Eq. (55) states that the time-dependent rate of change in magnetic flux, through a surface bounded by a closed path, is negatively proportional to the line integral of the electric field it induces over that path.

Differential Form in the Time-Domain

By applying Stokes’s theorem to left-hand side of Eq. (55), we can obtain the differential form of Faraday’s law:

(56)\[\nabla \times {\bf e} = - \, \frac{\partial {\bf b}}{\partial t}\]

Eq. (56) states that time varying magnetic fields will induce rotational electric fields. Furthermore, the curl of the induced electric fields opposes time-dependent changes in the inducing magnetic field.
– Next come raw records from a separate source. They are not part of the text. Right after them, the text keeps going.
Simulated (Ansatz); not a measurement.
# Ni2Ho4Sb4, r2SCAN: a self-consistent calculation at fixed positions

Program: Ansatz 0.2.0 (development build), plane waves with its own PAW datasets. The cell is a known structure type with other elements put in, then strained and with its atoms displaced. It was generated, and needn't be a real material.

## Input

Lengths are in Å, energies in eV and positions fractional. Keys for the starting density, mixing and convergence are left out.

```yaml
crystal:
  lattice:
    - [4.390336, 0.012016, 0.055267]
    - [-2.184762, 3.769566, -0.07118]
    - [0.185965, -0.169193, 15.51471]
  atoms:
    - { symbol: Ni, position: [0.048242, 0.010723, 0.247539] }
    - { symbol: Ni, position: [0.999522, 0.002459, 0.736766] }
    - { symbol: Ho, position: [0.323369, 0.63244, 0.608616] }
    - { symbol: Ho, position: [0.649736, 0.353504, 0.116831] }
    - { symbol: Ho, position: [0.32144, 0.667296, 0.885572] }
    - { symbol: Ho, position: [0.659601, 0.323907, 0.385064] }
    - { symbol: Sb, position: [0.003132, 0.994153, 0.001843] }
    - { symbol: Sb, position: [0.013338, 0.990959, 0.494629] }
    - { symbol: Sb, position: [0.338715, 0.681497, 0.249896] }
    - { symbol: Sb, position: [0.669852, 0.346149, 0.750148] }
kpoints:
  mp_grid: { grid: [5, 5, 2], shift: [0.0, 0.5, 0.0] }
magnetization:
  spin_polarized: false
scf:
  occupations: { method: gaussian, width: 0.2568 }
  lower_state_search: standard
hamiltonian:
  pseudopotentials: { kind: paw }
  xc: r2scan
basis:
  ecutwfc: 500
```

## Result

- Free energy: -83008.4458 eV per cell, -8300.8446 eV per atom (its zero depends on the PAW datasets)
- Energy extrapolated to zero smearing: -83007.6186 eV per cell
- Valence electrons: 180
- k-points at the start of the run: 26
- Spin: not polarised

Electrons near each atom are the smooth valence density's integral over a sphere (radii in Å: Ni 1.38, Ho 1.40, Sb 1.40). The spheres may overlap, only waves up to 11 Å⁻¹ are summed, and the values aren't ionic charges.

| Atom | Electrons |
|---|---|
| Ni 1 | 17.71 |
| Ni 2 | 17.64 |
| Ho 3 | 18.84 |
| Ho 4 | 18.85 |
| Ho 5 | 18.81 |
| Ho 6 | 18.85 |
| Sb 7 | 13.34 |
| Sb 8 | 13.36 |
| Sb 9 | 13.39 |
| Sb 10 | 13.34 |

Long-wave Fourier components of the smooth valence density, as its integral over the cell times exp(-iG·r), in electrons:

Faraday’s Law in the Frequency-Domain

The frequency-domain representation of Faraday’s law can be obtained by applying a Fourier transform to Eqs. (55) and (56). The integral form of Faraday’s law in the frequency domain is:

(57)\[\oint_C {\bf E} \cdot d{\bf l} = - \, i \omega \int_A {\bf B} \cdot \hat n \, da\]

Similarly using Stokes’ theorem, the differential form of Faraday’s law is:

(58)\[\nabla \times {\bf E} = - \, i \omega {\bf B}\]

where \(\omega\) is the angular frequency, \({\bf E}\) is the frequency-dependent electric field and \({\bf B}\) is the frequency- dependent magnetic flux density.

From Eq. (58) , we can infer two things:

  1. Induced rotational electric fields are proportional to the angular frequency; this implies that electromagnetic induction is larger at higher frequencies.

  2. Induced rotational electric fields, and the frequency-dependent magnetic fields responsible for them, are 90 degrees out of phase.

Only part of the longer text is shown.